I agree that this episode is a bit callous with death and very not trek, but it also just feels forced. The ship needs to have this sweep done to remove the mcguffin number one so it looks shinier, but meanwhile a crew of weapons dealers decides to enter the certain death trap to get mcguffin number two, which apparently blows up at the drop of a hat, proving that they have a really cool hijacking technology, but not that they no diddlysquat about current events or the ship they are boarding, since presumably they could have gotten on the 24th century equivalent of Wikipedia to find out the bald dude is the captain, not the barber.

Also, starfleet security again sucks, as apparently we stopped doing background checks on anyone, since the bad guys can not only infiltrate as a technical crew (nobody notices they aren’t the regular guys or do they do this often?) but also take over the cocktail party. You’d think you’d have some security measures in place to prevent starships from getting stolen while everyone is away…

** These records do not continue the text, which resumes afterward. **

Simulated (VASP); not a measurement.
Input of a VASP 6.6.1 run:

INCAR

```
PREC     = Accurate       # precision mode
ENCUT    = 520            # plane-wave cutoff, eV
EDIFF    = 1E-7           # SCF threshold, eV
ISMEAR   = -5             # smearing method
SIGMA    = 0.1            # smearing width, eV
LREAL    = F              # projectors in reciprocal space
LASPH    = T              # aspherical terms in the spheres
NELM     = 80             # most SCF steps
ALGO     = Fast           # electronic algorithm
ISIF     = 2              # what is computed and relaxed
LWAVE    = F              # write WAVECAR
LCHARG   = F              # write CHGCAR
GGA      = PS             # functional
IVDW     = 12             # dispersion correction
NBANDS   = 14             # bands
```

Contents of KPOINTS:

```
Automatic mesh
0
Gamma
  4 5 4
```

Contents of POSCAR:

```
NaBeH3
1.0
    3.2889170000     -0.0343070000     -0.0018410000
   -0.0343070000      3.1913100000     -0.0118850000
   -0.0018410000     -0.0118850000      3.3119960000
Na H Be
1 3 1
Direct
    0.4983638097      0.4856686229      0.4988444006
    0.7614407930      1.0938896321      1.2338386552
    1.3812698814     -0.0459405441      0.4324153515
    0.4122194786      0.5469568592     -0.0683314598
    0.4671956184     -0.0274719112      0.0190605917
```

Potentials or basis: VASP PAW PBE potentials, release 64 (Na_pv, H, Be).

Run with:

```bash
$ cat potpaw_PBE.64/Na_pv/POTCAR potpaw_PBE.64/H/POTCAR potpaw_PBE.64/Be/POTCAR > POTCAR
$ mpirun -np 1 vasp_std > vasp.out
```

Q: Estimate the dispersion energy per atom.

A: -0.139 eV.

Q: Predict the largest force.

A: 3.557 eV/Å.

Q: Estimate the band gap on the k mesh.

Also, apparently they are incredibly lax about keeping track of people wandering off and on the ship. You’d think that there would be a life sign sweep protocol in place to prevent accidents or something, but apparently that doesn’t occur to anyone. At least a transporter operator saying- hey wait a minute- the bald guy just got on the ship and he isn’t back yet before the deadly cleaning ray is turned on.

Amd lastly, if you have a Baryon beam that kills everyone but leaves a starship completely in tact, why hasn’t anyone weaponized it. Seems like a nifty space pirate thing to do…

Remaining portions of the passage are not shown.